Friday, December 30, 2005 

God hates the heartland?

The lovely Ms. Machiavelli was just making this observation last night:

I’ve been trying to figure out why God has been sending all those horrible grass fires to Texas. At first I thought it was because God dislikes George W. Bush, and so is punishing Texas. But then in fairness, I realized that God’s time is different than man’s time, and it may be that God is having a delayed reaction to the governorship of Ann Richards, which means the grass fires are the Democrats' fault. Or maybe God doesn’t like Molly Ivins and is punishing Texas because of her. Maybe he’s having a conniption fit about Brokeback Mountain. Of course, most of the sex scenes take place in Montana, while it’s only Jake Gyllenhaal’s pretend marriage that takes place in Texas. So if God was being more exact, He should send grass fires to Montana, not Texas. So maybe it is Molly Ivins.

She is smart.

Thursday, December 29, 2005 

Interesting

This is a take I had not heard:
There is no need to yell and scream. No need to be strident and shrill. What is needed is that conservatives learn their proper role. Now by conservative, I mean people who are not creative, but who are, in the main, reactionary.In America, it has long been the case that the creative class tended toward liberality, since that is, in large part, what enables them to be creative. Creativity is a generative and generous act. But many of those who are not creative make the mistake of becoming, or being, reactive, as if reactivity balanced creativity. But this is not the proper order. The proper thing for the non-creatives to do is to be receptive, not reactive. Creativity is the yang, receptivity is the yin. All of life is infused with both characteristics. No one is completely one way or the other. There are simply aptitudes and orientations. America is prevented from evolving naturally by this miscalculation. Instead of great ideas being nurtured and developed by those who would be receptive, instead they are reacted against, shot down, and the balloon bursts…if it is ever given wind in the first place.

Thursday, December 22, 2005 

I link to this guy too much

But he consistently has the most interesting take, read the whole article:

Funny how things work over there in Conservative Land. If a conservative mouthpiece actually harms national security in the pursuit of attacking a liberal president or policy, well, then, that's just good old hardball politics. Just ask Valerie Plame.And besides, you can always just give it a few years. Then, when everyone's forgotten who actually caused this security breach and why, a smart, Orwellian conservative figurehead can always use the incident later to bash the "mainstream media" for doing its job.

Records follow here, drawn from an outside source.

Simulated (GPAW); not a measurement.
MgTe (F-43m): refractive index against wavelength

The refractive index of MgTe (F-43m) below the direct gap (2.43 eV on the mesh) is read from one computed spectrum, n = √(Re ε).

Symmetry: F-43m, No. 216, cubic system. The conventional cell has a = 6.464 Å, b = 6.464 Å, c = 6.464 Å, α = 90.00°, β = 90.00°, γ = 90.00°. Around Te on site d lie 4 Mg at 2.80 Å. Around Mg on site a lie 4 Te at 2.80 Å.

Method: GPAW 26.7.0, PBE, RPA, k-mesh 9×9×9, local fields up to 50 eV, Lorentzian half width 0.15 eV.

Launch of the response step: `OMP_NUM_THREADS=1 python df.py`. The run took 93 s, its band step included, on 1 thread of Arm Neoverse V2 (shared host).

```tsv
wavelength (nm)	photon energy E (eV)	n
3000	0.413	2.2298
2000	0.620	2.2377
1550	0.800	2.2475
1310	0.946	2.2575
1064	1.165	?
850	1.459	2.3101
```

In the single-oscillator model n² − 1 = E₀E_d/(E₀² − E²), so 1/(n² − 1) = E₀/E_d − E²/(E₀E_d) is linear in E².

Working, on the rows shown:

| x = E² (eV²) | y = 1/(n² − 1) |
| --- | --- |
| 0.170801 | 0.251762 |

Tuesday, December 20, 2005 

This is beautiful

Talking Points Memo has a great post on the historical context of Bush's latest crime:
Jefferson's argument, however, wasn't that the president had the prerogative to set aside the law. It was that the president might find himself in a position of extremity in which there was simply no time to canvass the people or a situation in which there was no practicable way to bring the relevant information before them. In such a case the president might have an extra-constitutional right (if there can be such a thing) or even an obligation to act in what he understands to be the best interests of the Republic. The clearest instance of this would be a case where the president faced a choice between letting the Republic be destroyed or violating one of its laws. But that wasn't the end of his point. Having taken such a step, it would then be the obligation of the president to throw himself on the mercy of the public, letting them know the full scope of the facts and circumstances he had faced and leave it to them -- or rather their representatives or the courts -- to impeach him or indict those who had taken it upon themselves to act outside the law.

 

Yes!

Intelligent Design has been trounced in Dover, PA.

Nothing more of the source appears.